When studying for the CCSP exam, you must consider how to implement data security technologies and design data security strategies that fit your business and security needs. The following technologies are commonly applied as part of a comprehensive data security strategy in the cloud:
  • Encryption and key management
  • Hashing
  • Data loss prevention (DLP)
  • Data de-identification (by masking and data obfuscation)
  • Tokenization

Encryption and key management

As encryption pertains to cloud data security, encryption and key management are critical topics that must be fully understood in order to pass the CCSP exam. With resource pooling (and multitenancy) being a key characteristic of cloud computing, it’s important to remember that physical separation and protections are not commonly available in cloud environments. As such, strategic use of encryption is crucial to ensuring secure data storage and use in the cloud.

When designing or implementing encryption technologies, remember that an encryption architecture has three basic components:

  • The data being secured
  • The encryption engine that performs all encryption operations
  • The encryption keys used to secure the data
While it would seem like encrypting everything would be the best way to ensure data security, it’s important to consider that encryption has a performance impact on systems; system resources are used in order to process encryption algorithms every time data is encrypted or decrypted, which can add up if encryption is used excessively. As a CCSP, it is up to you to implement encryption so that data is as secure as possible while minimizing the impact to system performance.

Countless other challenges and considerations exist when implementing encryption technologies, both on-prem and in cloud environments. Some key cloud encryption challenges are

  • Almost all data processing requires that data is in an unencrypted state. If a cloud customer is using a CSP for data analysis or processing, then encryption can be challenging to implement.
  • Encryption keys are cached in memory when in use and often stay there for some time. This consideration is a major point of in multitenant environments because memory is a shared resource between tenants. CSPs must implement protections against tenants’ keys being accessed by tenants who share the same resources.
  • Cloud data is often highly replicated (for availability purposes), which can make encryption and key managing challenging. Most CSPs have mechanisms in place to ensure that any copies of encrypted data remain encrypted.
  • Throughout the entire data lifecycle, data can change states, locations, and format, which can require different applications of encryption along the way. Managing these changes may be a challenge, but understanding the Cloud Secure Data Lifecycle can help design complete end-to-end encryption solutions.
  • Encryption is a confidentiality control at heart. It does not address threats to integrity of data on its own. Other technologies discussed throughout this chapter should be implemented to address integrity concerns.
  • The effectiveness of an encryption solution is dependent upon how securely the encryption keys are stored and managed. As soon as an encryption key gets into the wrong hands, all data protected with that key is compromised. Keys that are managed by the CSP may potentially be accessed by malicious insiders, while customer-managed encryption keys are often mishandled or mismanaged.
As the last point indicates, key management is a huge factor in ensuring that encryption implementations effectively secure cloud data. Because of its importance and the challenges associated with key management in the cloud, this task is typically one of the most complicated ones associated with securing cloud data.

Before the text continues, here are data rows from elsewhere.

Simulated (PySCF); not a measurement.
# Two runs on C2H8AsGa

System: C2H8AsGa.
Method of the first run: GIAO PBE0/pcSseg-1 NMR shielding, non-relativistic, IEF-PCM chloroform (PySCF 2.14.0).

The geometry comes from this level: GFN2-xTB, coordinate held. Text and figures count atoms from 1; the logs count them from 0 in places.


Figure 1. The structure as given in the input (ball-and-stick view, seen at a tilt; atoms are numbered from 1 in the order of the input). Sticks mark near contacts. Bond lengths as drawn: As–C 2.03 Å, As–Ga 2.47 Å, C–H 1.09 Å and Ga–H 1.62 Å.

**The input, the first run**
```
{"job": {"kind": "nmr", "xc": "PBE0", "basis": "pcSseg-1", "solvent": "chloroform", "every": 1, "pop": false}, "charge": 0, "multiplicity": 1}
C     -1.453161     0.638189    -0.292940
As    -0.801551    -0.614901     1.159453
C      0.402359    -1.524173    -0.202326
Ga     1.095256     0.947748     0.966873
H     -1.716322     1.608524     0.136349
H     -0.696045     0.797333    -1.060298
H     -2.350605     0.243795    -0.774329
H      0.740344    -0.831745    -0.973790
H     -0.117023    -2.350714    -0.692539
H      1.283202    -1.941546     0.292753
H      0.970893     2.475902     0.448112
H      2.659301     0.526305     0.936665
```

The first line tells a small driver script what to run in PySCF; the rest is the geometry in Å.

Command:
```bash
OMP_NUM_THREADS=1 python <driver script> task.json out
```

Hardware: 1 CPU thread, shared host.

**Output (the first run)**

When developing your organization’s encryption and key management strategy, it’s important that you consider the following:

  • Key generation: Encryption keys should be generated within a trusted, secure cryptographic module. FIPS 140-3 validated modules have been tested and certified to meet certain requirements that demonstrate tamper resistance and integrity of encryption keys.
  • Key distribution: It’s important that encryption keys are distributed securely to prevent theft or compromise during transit. One best practice is to encrypt keys with a separate encryption key while distributing to other parties (in PKI applications, for example). The worst thing that could happen is sending out a bunch of “secret” keys that get stolen by malicious eavesdroppers!
  • Key storage: Encryption keys must be protected at rest (both in volatile and persistent memory) and should never be stored in plaintext. Keys may be stored and managed internally on a virtual machine or other integrated application, externally and separate from the data itself, or managed by a trusted third party that provides key escrow services for secure key management. A Hardware Security Module (HSM) is a physical device that safeguards encryption keys. Many cloud providers provide HSM services, as well as software-based HSM capabilities.
  • Key destruction or deletion: At the end of the encryption key’s lifecycle, there will be a time that the key is no longer needed. Key destruction is the removal of an encryption key from its operational location. Key deletion takes it a step further and also removes any information that could be used to reconstruct that key. To prevent a Denial of Service due to unavailable keys, deletion should only occur after an archival period that includes substantial analysis to ensure that the key is in fact no longer needed.

Cloud environments rely heavily on encryption throughout the entire data lifecycle. While encryption itself is used for confidentiality, the widespread use of encryption means that availability of the encryption keys themselves is a major concern. Pay close attention to availability as you’re designing your key management systems and processes.

Hashing

Hashing, as depicted, is the process of taking an arbitrary piece of data and generating a unique string or number of fixed-length from it. Hashing can be applied to any type of data — documents, images, database files, virtual machines, and more.

Hashing. Hashing.

Hashing in a data structure provides a mechanism to ensure the integrity of data. Hashes are similar to human fingerprints, which can be used to uniquely identify a single person to whom that fingerprint belongs. As seen, even the slightest change to a large text file will noticeably change the output of the hashing algorithm. Hashing is incredibly useful when you want to be sure that what you’re looking at now is the same as what you created before. In cloud environments, hashing helps verify that virtual machine instances haven’t been modified (maliciously or accidentally) without your knowledge. Simply hash your VM image before running it and compare it to the hash of the known-good VM image; the hash outputs should be identical.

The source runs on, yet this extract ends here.